When I was a child Easter always came in conjunction with a week off from school; Spring Break we called it, and we still do.
Spring Break always came with Eastertide, but in the public schools we were not allowed to call it Easter Break, on account of the separation between church and state, a separation that we are wise to maintain.
I am not sure when it happened, but at some point those old-conventions began to change, school boards stopped planning the spring break to coincide with the Christian holiday.
Maybe this was due to a sensitivity concerning cultural hegemony of Christianity that had begun to develop in secular society, or perhaps the change reflected a desire to cohere more closely to such constitutionally required demarcations as the freedom of religion, and the freedom from religion, or maybe it was just because the Easter festivities have an erratic cycle and at variance with the solar year, and therefore it presents a complex set of challenges for curriculum schedulers.
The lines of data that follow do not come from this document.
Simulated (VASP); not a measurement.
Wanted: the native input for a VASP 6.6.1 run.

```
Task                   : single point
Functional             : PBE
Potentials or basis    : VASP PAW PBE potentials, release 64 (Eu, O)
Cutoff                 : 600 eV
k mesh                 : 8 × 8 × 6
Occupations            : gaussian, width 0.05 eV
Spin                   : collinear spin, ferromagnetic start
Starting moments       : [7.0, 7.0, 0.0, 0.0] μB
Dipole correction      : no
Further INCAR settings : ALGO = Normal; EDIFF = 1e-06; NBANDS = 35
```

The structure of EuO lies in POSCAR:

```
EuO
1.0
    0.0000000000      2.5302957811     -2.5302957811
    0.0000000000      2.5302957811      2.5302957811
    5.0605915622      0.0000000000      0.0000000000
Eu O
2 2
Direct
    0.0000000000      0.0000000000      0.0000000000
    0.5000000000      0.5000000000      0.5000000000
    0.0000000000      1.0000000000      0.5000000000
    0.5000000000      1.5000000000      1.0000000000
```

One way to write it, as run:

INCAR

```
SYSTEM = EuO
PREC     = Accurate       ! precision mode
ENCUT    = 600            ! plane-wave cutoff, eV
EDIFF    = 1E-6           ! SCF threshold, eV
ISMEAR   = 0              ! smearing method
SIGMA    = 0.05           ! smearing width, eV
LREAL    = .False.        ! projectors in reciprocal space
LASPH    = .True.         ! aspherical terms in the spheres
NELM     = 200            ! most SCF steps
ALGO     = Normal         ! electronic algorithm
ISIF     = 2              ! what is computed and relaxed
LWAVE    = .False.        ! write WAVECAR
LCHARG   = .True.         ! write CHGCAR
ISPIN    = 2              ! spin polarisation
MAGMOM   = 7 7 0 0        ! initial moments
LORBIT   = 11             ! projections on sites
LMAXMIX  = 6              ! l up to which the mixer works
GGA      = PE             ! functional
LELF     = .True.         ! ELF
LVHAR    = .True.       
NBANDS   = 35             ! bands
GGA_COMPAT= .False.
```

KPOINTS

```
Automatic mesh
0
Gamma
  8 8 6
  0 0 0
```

Easter, like Passover and Ramadan follows Selene, the wandering Titaness, our silvery-moon.
Sometimes Easter comes as late as my birthday, April 22nd, which is Earth Day, other times it is as early as my sister Raney’s birthday, March 28th.
In the years when Easter fell on our birthday’s we were able to experience that same sense of being overlooked that some kids felt whose birthdays fell on holidays like Christmas or New Year’s Eve, Thanksgiving, the Fourth of July or Halloween…just a taste of it, every now and then, because, as I mentioned, the cycle is erratic.
There are many ways to celebrate Easter and many layers to the Holiday.
In America, Easter is most clearly represented by its palette of pastels:
The donning of spring garments, flowered hats and dresses for the ladies, pressed suits for the men, greening lawns and budding trees, crocus and lilies.
Easter is about hard-boiled eggs died with bright colors and hidden around the house, in the yard and garden.
In
America Easter is means jellybeans, chocolates and other candies, for my family
it meant a feast of baked ham, green beans and potatoes au gratin.
For many people Easter has little to do with Jesus, and the commemoration of the resurrection, which is at the root of the holiday, the good news that Christ has risen.
In the Christian context Easter is a celebration of Jesus, the new lawgiver, guiding the people to a new promised land in a new Passover; it is the foundation of the church leading the poor and downtrodden to a world beyond the veil of time and space, beating down the doors of death and arriving in a place that is free from pain and anguish.
When we were young my brothers and sisters and I would always watch Cecil B. De Mill’s epic, The Ten Commandments, starring Charlton Heston as Moses; we watched his transformation from prince to exile, as he discovered his identity and freed his people from a life of bondage.
Watching this movie was a tradition followed by millions of Americans, and it more clearly connected the Christian holiday to its Jewish roots than any sermon I ever heard in church…though we were ostensibly Christian, Lutherans and Catholics, my family rarely went to church on Easter, we hardly ever went to church at all.
For many folks, Easter marks the equinox, a celebration of the change in the arc of the sun, in the angle of its light, a change from the dark days of winter to the bright days of spring.
It is a celebration of life over death and the expectation of summer, the season of planting and hope for the future.
This year Easter comes at the end of an mild winter on the northern plains. It comes in the midst of the ongoing war in Ukraine, and war between Israel and Palestine, it comes as women in the United States are step by step losing the franchise of citizenship, it comes with church bells ringing and with Christians on either side of the political divide both cheering and lamenting the autocratic forces that threaten our own democracy, promoting political violence and even civil war.
This Easter, as with every Easter since the murder of Jesus, there is good reason to mourn the terrible state of humanity, and some reason to hope for our future.
It is a day on which we should ask ourselves what the best way is to be restored to ourselves, reconciled with our families and our communities, and how we can share those hopes and expectations with the world.